The Real Victims of Our Cowardice
In the past few weeks I have used strong negative language:
Please understand: this is not an emotional reaction on my part. Instead, it is an intentional effort to call you out. And it is this “intentionality” that I encourage you to undertake as well. It is time we, as a profession, called out our “NaySayers” and detractors, our “doom and gloomers.”
Have I made you angry? I cannot say I am sorry. You should be angry. At least I have created some emotion and out of that emotion may come some resolve and out of that resolve may come some action.
This past two weeks have taught me the difference between sadness and discouragement.

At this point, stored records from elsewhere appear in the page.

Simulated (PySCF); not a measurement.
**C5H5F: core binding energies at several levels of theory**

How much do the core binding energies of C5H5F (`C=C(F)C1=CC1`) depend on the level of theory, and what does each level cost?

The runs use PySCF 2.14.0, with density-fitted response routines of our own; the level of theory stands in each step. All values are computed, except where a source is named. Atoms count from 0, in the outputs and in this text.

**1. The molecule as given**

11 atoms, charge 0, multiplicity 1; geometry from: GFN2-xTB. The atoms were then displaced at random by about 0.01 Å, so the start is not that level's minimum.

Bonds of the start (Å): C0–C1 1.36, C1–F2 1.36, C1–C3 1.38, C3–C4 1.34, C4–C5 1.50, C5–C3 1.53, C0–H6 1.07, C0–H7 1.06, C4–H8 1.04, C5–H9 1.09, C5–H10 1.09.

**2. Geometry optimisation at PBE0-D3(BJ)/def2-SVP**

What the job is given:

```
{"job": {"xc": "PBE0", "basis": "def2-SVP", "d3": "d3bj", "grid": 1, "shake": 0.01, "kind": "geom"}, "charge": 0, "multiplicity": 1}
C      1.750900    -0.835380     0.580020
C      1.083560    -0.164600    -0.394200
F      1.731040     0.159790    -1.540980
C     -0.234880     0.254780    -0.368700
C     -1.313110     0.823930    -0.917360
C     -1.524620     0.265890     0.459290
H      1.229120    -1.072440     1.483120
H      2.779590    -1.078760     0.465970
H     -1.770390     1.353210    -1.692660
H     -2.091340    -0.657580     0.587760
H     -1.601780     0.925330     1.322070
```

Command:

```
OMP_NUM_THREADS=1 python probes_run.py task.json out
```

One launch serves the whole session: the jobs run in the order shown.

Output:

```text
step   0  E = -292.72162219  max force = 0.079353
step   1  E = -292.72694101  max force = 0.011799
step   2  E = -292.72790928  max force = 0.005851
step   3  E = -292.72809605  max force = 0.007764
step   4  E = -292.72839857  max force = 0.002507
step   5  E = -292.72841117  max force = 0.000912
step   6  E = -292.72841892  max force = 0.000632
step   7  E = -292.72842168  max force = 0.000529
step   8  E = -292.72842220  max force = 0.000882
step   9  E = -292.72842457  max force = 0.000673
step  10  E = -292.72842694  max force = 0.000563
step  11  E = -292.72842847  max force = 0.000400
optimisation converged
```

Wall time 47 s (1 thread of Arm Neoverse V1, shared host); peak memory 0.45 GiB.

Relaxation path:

Thankfully, I am not discouraged. But I am sad. Very sad. And sadness has an effect…an enervating effect.
I am feeling your pain.
That pain comes from having the answers to your client’s questions but facing an increasing number of people who are less and less interested in answers. I have that same pain. In most instances, I know what needs to be done to turn a business around. A bold statement? Really? In most instances, you know what needs to be done to best help a family. Likewise, my experience and training enable me to know what needs to be done to solve most business problems. In my case, if it is a parallel, our profession seems fixated on a direction that, for more than 30 years, has produced only more of the same…decline. I have learned that tact and diplomacy can work; but not often. So, I have chosen a tactic that I think you should adopt as well: Boldness. After all, most of you have lost so much ground that you can only gain.
My sadness comes from the awareness that I can’t win them all. My optimism, though, comes from my unwillingness to give up. My willingness to fight for what I believe. From the cold, stark fact that I know that if I give in (even just a little bit) the battle is lost. More important, though, is the experience that the more I am willing to take a stand the more I win…some.